Monday, May 24, 2010

Insurance firms target low-end market via phones

The sale of insurance products through the mobile phone has opened a new door for the sector to roll out cheap products expected to spur growth in the Kenyan market.

The technology is set to cut the high administration costs that made it difficult for local firms to enter the micro insurance market that has been tipped to deepen insurance penetration, which has remained at a mere 2.5 per cent of the population for nearly a decade.

Micro insurance offers risk cover to the poor with its main features being small amounts of premiums paid by policy holders.
Equity Bank and Safaricom have launched a mobile based platform that allows consumers to make payments, which are as low as Sh530 annually or Sh10.2 weekly, that local insurance firms are hoping will help them capture the low end of the market.
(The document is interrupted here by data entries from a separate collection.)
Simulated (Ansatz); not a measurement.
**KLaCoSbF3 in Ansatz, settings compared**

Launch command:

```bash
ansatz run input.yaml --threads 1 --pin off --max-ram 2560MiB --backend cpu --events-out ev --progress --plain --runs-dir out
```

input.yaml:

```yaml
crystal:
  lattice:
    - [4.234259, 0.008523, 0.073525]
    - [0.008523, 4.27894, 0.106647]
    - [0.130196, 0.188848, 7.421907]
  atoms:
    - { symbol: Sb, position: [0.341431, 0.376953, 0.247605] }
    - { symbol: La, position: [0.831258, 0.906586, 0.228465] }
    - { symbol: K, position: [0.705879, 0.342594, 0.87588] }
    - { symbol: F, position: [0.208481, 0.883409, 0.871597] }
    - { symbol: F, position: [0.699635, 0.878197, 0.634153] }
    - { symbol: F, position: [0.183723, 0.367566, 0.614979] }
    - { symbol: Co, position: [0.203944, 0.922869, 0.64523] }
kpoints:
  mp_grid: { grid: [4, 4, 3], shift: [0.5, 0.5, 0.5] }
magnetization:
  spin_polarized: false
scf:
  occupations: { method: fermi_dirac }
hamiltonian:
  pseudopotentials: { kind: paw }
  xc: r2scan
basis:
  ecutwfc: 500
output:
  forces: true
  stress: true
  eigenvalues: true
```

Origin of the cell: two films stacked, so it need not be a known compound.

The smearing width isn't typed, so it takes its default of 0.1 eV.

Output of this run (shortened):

The mobile-based payment is set reduce the insurers wage bill and distributions costs such as running branches and agents commissions, which are insurers’ biggest cost item.

“Collection of insurance premiums and payment of claims is one of the major challenges of the insurance sector and the ability to do these through mobiles will cut costs and reduce customer inconvenience,” said Joseph Kameri, the marketing and distribution manager at UAP.

He added that savings brought by the mobile based payment system will in turn create headroom for lowering the cost of insurance products, especially those targeted at the low end market.

Analysts say that the service will help in taking micro insurance to the bottom end of the market where they are needed the most but where insurance firms find it too expensive to operate because of thin volumes.

The low insurance penetration has been blamed low confidence in insurance products and lack of products targeted at the low and mid-end niches.

This has seen the local insurance sector perform dismally compared to its peers in the financial industry notably the banking sector.

“Micro insurance presents a major growth opportunity for the insurance industry in Kenya because it is inclusive of most of the population,” says Ashok Shah, the managing director of APA Insurance.

The entry into the down market is not only expected to guarantee a steady stream of earnings for these firms, but also offer an opportunity for individuals and SMEs to be roped into the insurance bracket.

In doing so, local insurers will be following in the footsteps of the banking sector that went down-market in 2003 -- leading to sharp a growth in the sector.

Banks have seen pre-tax profits grow from Sh7.1 billion in 2004 to Sh24.6 billion in 2008 compared to that of the insurance sector that dropped from Sh1 billion to Sh500 million over the same period.

Already, local insurance firms are angling to be part of the Equity-Safaricom deal, egged on by the large number of Equity and Safaricom clients who are uninsured.